Like Marshall, Hoban uses a slightly ridiculous protagonist who struggles with certain aspects of daily life: eating, maintaining a friendship, managing anxiety, coping with envy.

Maybe the greatest Frances book--"Bread and Jam for Frances"--has Frances rejecting a well-balanced diet. She will eat only bread and jam. The story has inevitable twists; peer pressure plays a role, and also, when Mother Badger stops fighting Frances, then the bread-and-jam diet seems less sensational, and less interesting. Frances finally demands spaghetti with meatballs.

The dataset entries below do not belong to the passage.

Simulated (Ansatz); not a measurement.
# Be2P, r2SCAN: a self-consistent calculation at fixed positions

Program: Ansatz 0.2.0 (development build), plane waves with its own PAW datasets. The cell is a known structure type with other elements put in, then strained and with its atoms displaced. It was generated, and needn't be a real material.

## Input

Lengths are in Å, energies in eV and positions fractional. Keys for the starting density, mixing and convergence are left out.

To me, the thing that makes this book so special is the set of songs Frances writes about food. For example, a note to an egg:

I do not like the way you slide,
I do not like your soft inside,
I do not like you lots of ways,
And I could do for many days 
Without eggs.

And a song for meat:

What do cutlets wear before they're breaded?
Flannel nightgowns? Cowboy boots?
Furry jackets? Sailor suits?

Finally, a celebration of sweets:

Jam on biscuits, jam on toast,
Jam is the thing that I like most.
Jam is sticky, jam is sweet,
Jam is tasty, jam's a treat--
RASPberry, STRAWberry, GOOSEberry, I'M very
FOND.....OF....JAM!

Like Marshall, Hoban did not "suffer" for his art. The picture books just flowed out of him. He spoke of them in a dismissive way, and he eventually left children behind and wrote just for adults. The mind reels.

I wish Hoban had stuck with Frances for ten or twenty additional books.